Full color prints, mixing colored PLA? Anyone else as skeptical as I am?

I just realized that their logo is a teardrop shape, just like the reprap logo, but a little more irregular.

Flashy website with no sign of proof…

@Pamela_Hauff possible v feasible is a different question. It’s probably possible, but it is so incredibly impractical. The print head would need to move very slowly and regularly purge its molten champer when changing colors.

Thing is, Lexmark was doing something similar in the 2D world using wax cartridges in the mid nineties., so it’s not 100 percent out of the range of believability. They could be using a method to inject color into melted fiber before it extruded.

@Donald_Gaither_Wooki they have stated that they definitely mixing colored PLA (from cartridges, of some sort), not adding color to un-colored plastic.

Filed firmly in the “believe when seen” bin…

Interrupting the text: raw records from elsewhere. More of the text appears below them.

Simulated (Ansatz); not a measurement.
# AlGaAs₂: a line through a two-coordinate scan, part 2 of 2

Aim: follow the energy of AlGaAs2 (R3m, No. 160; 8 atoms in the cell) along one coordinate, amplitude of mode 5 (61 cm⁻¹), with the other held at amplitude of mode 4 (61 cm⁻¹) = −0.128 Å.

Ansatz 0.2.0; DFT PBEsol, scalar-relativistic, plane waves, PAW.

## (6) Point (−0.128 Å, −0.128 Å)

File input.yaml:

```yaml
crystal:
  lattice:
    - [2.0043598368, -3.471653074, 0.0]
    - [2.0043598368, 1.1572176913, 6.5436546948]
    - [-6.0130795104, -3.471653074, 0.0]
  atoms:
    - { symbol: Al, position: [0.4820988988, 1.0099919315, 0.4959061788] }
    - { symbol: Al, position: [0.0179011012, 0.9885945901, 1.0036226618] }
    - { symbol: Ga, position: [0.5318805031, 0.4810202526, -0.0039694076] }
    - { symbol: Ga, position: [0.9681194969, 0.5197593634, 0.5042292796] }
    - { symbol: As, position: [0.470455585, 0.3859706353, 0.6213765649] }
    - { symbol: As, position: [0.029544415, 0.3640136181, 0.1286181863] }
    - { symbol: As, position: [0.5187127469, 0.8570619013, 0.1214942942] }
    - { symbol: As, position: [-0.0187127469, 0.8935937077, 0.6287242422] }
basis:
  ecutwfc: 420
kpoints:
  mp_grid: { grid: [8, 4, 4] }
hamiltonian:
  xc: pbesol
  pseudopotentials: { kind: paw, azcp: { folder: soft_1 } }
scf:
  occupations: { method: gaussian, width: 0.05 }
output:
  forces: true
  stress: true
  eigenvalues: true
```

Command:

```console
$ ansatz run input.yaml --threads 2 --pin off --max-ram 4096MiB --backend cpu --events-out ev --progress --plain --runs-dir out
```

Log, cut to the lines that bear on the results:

Where do they say this? All I see is “Just like normal ink printers, the ProDesk3D uses its proprietary 5-colour PLA cartridge system, capable of mixing primary printing colors to generate the colors of choice for the object you wish to print.” which could easily be a cartridge with 5 dye colors and uncolored PLA similar to the way photo printers have 5 colored toners and clear coat in their cartridge. Or it may have PLA powder that is spritzed into a single heating chamber.

They say it explicitly in the interview here: http://engineervsdesigner.com/67-botobjects-mike-duma-martin-warner/

Ok, thanks.

You could probably get a system to work that printed a layer of clear PLA (it wouldn’t work with opaque) and then used an inkjet print head to color the perimeter. Extrude another layer, print the color on, lather, rinse, repeat.

@Whosa_whatsis Which is basically the premise of the MCOR IRIS, among other similar stuff. Though they use layers of cut paper instead of plastic, which has obvious benefit to absorbing inkjet ink.

I know, but if you use a transparent substrate, you don’t need to fully absorb the ink.

I was thinking of ways to do this as well, I was testing inking the filament going into the extruder with a permanent marker. Having worked with standard food dyes in high concentrations and seeing how they mix the idea is dyes (think red#5 or what ever it is) have pretty incredibly small particles, it worked to make yellow come out not yellow.

I think it would be possible if you could prefabricate the filament before it goes in the hotend. You could achieve this whit some kind of Filabot.
I was just thinking.

@Whosa_whatsis After listening to that interview, my initial assessment that this was BS has been tempered a tad. If these guys are pulling a fast one, they certainly have done their homework. The interviewers mentioned pellets at one stage. Perhaps these guys are dealing with the melt chamber/mixing process in a very different way than just ramming several filaments into a hot end…

Proprietary cartridge - 'nuff said

According to the update here: http://www.3dprinter-world.com/article/botobjects-prodesk3d-too-good-be-true

This printer is not actually full-color, but allows you to create arbitrary solid colors by mixing filaments, which is neither original nor terribly impressive, but it is plausible and a nice feature if they can get it to work well. Still no photos of prints or of the machine itself, but it’s no longer in the same category as perpetual motion machines.

But what if they make one filament in different colors. This could produce full color prints. Depending on 3d colored model the filament is made before the print. So when one part of 3d model must be red the specific length and position on the filament is red. I think this would be possible.

@Miha_Pelko You’ve obviously never tried to change filament colors, particularly from dark to light. It takes a lot of filament to effectively flush out the old color.

I know this I have experience whit injection molding and i have changed filament on my 3d printer. This is the problem I think they have solved.
Ok, so my thoughts are wrong.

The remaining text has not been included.